Hey Dad, what's in the container on the counter?
Oh, those are some breakfast cookies I made today.
Say what? Did you just say breakfast cookies?
Yeah, I thought they'd be great for a breakfast on the fly, they're sort of like a portable bowl of oatmeal.
Shut Up!
No really, they're loaded with grains and nuts and dried fruit, just like a bowl of oatmeal.
So you're telling me that tomorrow morning I can eat cookies for breakfast?
Uh…yeah, I guess that's what I'm saying.
SHUT UP!
Hey relax, will you.
How come I never hear you get this excited when I offer you a bowl of oatmeal?
Oh….and stop saying shut up or I'm giving your cookies to Muppet!
If I were a gambling man I'd be willing to bet that any of you that make these little flavor bombs will experience a conversation eerily like the one I just recounted. Why? Because as weird a concept as breakfast cookies might be to those of us masquerading as adults, the whole idea is even more bizarre to our kids. I can't even imagine what my reaction would have been to my mom telling me she had baked me cookies for breakfast, I probably would have peed myself.
Anyway….you've been warned.
I came across the idea for these lovelies in the January issue of Bon Appétit in the form of Almond-Cranberry Quinoa Cookies. They pitched them as a great quick breakfast alternative, and when I thought about how my kids would bow down before me if I made these for them, I put them on the "to-make" list. Then, after chatting a few days later with my friend Gina who told me she had already tried the recipe and that they were rock-star awesome, I moved them to the tippity-top of the "to-make" list, and the rest as they say is history.

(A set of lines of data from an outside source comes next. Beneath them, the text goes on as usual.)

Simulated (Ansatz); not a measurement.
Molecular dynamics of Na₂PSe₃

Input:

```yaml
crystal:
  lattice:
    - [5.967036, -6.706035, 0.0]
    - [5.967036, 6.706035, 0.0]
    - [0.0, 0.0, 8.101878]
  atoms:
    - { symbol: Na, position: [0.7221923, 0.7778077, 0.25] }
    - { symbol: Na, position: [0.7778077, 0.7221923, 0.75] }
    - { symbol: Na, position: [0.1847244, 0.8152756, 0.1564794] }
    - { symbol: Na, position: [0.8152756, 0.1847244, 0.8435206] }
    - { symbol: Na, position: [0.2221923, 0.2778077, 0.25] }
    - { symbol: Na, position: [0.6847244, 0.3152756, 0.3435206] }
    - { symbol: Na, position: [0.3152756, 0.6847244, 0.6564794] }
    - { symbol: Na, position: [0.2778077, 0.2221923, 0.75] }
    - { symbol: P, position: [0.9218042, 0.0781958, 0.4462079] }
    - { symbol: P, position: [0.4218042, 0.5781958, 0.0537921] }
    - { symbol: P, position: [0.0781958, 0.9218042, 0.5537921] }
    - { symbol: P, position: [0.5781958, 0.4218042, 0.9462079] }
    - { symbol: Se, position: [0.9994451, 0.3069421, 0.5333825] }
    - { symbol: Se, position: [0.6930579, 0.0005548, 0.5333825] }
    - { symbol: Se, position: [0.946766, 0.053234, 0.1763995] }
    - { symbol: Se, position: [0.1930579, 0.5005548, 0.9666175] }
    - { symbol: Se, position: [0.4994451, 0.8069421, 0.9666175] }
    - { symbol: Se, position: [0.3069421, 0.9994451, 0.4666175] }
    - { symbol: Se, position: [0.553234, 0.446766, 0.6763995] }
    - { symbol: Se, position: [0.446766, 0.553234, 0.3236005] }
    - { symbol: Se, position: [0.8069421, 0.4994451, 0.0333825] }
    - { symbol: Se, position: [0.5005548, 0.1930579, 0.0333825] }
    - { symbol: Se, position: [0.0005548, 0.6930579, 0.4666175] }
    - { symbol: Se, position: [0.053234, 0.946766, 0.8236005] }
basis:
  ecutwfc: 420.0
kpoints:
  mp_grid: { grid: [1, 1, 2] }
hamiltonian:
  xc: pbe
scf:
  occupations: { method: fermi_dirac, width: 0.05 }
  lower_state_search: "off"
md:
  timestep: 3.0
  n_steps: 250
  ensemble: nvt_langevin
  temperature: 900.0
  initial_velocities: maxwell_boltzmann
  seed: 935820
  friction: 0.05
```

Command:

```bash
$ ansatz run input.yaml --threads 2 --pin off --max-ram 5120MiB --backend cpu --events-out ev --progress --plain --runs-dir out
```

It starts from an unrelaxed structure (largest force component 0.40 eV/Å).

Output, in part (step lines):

As I often do, I decided to tweak the recipe a bit, partly due to personal taste, partly due to the stark reality of my pantry situation, and partly because I just can't help myself. I kept the basic quinoa-oat base of the cookie, but then switched a bunch of ingredients and their quantities to come up with a Blueberry-Coconut-Pecan version of these little breakfast goodies. And yes, they ARE rock-star good!
Go forth and make these, and prepare yourself for the tidal wave of gratitude that will surely flow from your kids…..it's pretty cool.
Cheers – Steve
Ingredients
- 1 1/2 cups white whole wheat flour
- 1 teaspoon kosher salt
- 1/2 teaspoon baking powder
- 1/2 teaspoon baking soda
- 1 stick unsalted butter, room temperature
- 1/2 cup (packed) light brown sugar
- 1/4 cup honey
- 2 large eggs
- 1 1/2 teaspoon vanilla extract
- 1/4 teaspoon cinnamon
- zest of 1 lemon
- 1 cup cooked quinoa, cool
- 1 cup old fashioned oats
- 1 1/2 cups dried blueberries
- 1/2 cup unsweetened, large flaked coconut
- 1 cup roughly chopped pecans
Instructions
- Heat oven to 375℉
- Line 2 baking sheets with parchment paper or silpat mats.
- Whisk flour, salt, baking powder, and baking soda in a small bowl and set aside.
- In a standing mixer, cream the butter, sugar and honey with a paddle attachment until light and fluffy. With the mixer running, add the eggs one at a time, giving the dough enough time to incorporate the first egg before adding the second. Add the vanilla extract, lemon zest and cinnamon and mix to combine.
- Turn the mixer to low and add the flour, mixing until just incorporated. Pull the mixing bowl from the stand and hand-stir in the quinoa, oats, blueberry, pecans, and coconut.
- Spoon the dough in 2 tablespoon portions onto the 2 baking sheets, spacing them about an inch apart. bake until golden, 12-15 minutes. Transfer cookies to a cooling rack and transfer to an air-tight container when fully cooled.